Top 5 leadership skills: Insights perspective

Endless research exists on what it takes to be a great leader. It’s often geared to large corporations with shareholders and thousands of employees to lead.  

But of course, influential effective leaders are needed in a host of settings and types of organisations, from global, profit-focused tech to cause-driven charities of all sizes, and even complex public sector teams. 

In this article, we consider close-up what we, as humans who show up for work each day, instinctively need from our leaders.  

We zoom in on the human aspect of how great leaders make people feel and how to get the best from the colleagues we lead.   

Perhaps only a few of us ever actually experience leaders who have the full suite qualities and skills we’ll explore, but that’s OK, because we believe there’s always room for professional development and growth…


With leadership, humanity comes first 

It's possible that different personality types might respond differently when asked what they like and respect in a leader.  

‘Thinking’ types (those who, in Insights Discovery language, lead with Fiery Red and Cool Blue energies) may instinctively cite vision, goal-setting, and decision-making qualities as being most important to them.  

For those who lead with ‘Feeling’ colour energies (Earth Green and Sunshine Yellow), qualities relating to collaboration, the ability to nurture, and exhibit fairness and kindness will be high on the list.  

We might also have different answers 30 years after we started our careers. Perspective and experience may teach us that we don’t want or need from a leader what we once thought we did.  

But the basics of how we like to be led are unlikely to pivot dramatically. When we strip it back, we humans have some pretty basic needs at work, even if we’ve never stopped to analyse it. We all appreciate certain ‘essentials’ in our leadership mix. 


Leadership qualities we need at work

Most of us probably agree that ‘at work’, we would like: 

  • to be clear about what’s expected of us and what difference our contribution will make
  • to understand the bigger picture of why we’re doing what we do, and why that matters to the future of the organisation we’ve chosen to be part of
  • to be able to trust our leaders to protect us, and to be decisive and solve problems with conviction and with empathy, especially during times of disruption
  • to be heard: to be asked how we are, appreciated for the unique skills mix we bring and what else we might need to do the job well
  • to feel inspired to work and encouraged to do well without undue pressure, threats or conflict (if this resonates, read our take on why leadership must embrace psychological safety in the workplace here)  

Let’s dive in and explore the five top leadership skills that we think are most likely to create a motivated, fired-up team… 


Leadership quality #5 - Courage 

Leadership can be incredibly challenging. It takes courage and resilience to take calculated risks and difficult decisions with conviction, over and over again as circumstances change. It takes courage to be accountable for those decisions and their impact.  

When things don’t go to plan, it perhaps takes even more courage to admit your mistakes and adjust the course. Troubleshooting, crisis management and problem-solving are, for many (not all!) personality types, deeply uncomfortable parts of the job. But the reality is that people look to you for answers in seemingly impossible situations, and they want to trust your decisions. This includes calling out unacceptable behaviour that doesn’t sit with your organisation’s core values. 

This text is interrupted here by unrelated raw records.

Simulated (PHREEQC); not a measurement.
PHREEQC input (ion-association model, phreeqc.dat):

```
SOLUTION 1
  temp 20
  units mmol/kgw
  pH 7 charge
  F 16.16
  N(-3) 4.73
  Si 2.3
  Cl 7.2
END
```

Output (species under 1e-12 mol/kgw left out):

Leadership quality #4 - Stability….with adaptability!  

No-one actively seeks a volatile, changeable, temperamental leader… 

Plenty exist, and certainly we all have bad days, but most of us prefer leaders who, even if they keep us on our toes, don’t generally make us feel on edge. A calm, stable, guiding presence is probably more conducive to getting the best from teams than inconsistency or ego-led decisions and behaviour. Not everyone’s default approach is ‘calm and considered’, of course, but it helps to have an awareness of how unsettling stressful unpredictability or impulsiveness can feel for others. 

Regardless of which colour energy they might lead with, effective leaders are able to adapt and flex under pressure without creating drama, and make allowances for inevitable changing environments and shifting goalposts with ease. Trust reappears here again as a central theme. People want to feel that you’ll act in their best interests while steering the organisation to success. 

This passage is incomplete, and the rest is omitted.